The UK insurance and reinsurance industry needs a new trade deal with the European Union (EU) that will allow UK and EU firms to operate across borders, the London Market Group (LMG) has said. Chairman of the insurance lobby group, Nicolas Aubert, said that such a deal was "crucial" considering London writes more than £8bn ($9.7bn) in insurance premiums from the EU every year.
In a statement which included the lobby group's Brexit recommendations, Aubert said, it was working with the UK government to seek "existing precedents in current international agreements which could be used for Brexit negotiations to support our industry".
LMG has also urged that regulatory equivalence be maintained in the new trade deal. "We expect that the EU will not permit UK undertakings to carry on business in the EU if there is a fundamental divergence in regulatory standards," LMG said, as quoted by Reuters.
The third requirement, the insurance lobby group pointed out was the need for a transition period. It said insurance firms would require time post Brexit to implement new terms of the EU trade deal. It added that during this transition time, UK insurance firms should be allowed to keep access to the single market.
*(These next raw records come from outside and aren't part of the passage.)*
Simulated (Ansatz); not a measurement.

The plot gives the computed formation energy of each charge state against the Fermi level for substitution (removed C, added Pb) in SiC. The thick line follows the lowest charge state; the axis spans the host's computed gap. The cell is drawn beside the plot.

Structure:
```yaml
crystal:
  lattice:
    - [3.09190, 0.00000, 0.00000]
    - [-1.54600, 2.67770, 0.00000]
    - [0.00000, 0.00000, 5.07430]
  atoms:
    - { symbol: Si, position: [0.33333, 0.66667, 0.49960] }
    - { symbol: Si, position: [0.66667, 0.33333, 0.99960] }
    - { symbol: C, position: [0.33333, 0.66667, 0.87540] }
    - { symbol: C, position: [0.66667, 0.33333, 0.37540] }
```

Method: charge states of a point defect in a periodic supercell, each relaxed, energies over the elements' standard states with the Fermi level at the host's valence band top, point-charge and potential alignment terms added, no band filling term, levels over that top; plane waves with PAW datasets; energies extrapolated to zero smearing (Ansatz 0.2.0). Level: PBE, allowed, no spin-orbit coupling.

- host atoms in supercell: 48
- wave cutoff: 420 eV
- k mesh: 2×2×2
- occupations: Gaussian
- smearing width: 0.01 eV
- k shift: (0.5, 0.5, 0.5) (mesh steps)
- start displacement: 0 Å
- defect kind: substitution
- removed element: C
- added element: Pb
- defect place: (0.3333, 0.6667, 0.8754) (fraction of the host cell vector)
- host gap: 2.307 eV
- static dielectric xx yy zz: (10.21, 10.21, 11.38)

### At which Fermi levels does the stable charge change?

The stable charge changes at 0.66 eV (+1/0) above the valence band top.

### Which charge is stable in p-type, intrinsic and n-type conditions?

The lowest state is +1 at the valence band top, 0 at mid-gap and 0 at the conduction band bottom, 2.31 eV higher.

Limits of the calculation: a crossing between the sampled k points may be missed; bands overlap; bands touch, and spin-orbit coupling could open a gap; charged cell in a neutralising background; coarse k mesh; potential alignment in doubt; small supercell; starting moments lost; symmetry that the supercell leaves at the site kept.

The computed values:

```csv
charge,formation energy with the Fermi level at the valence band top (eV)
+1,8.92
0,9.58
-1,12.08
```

The statement comes after Prime Minister Theresa May recently said that not having a Brexit deal was better than having a bad one. Moreover, the financial sector had given up on it demand for full EU passporting rights, but it is now seeking at least a limited market access for some sub-sectors.
Many insurance firms in the UK are already planning to setup their presence in the EU to ensure its operations continue in the region post Brexit. US insurer AIG recently said it planned to set up a subsidiary in Luxembourg. Meanwhile, Lloyd's of London too said that it may transfer some of its business to the EU if the UK fails to secure single-market access post Brexit.
LMG further noted that such insurers in the UK would take a decision by June 2017 as to which part in the EU it would setup a subsidiary to ensure continuation of its business across the bloc. On the downside, it added that this would be expensive and could cost about £50m, which does not include capital costs from splitting into two regulated entities.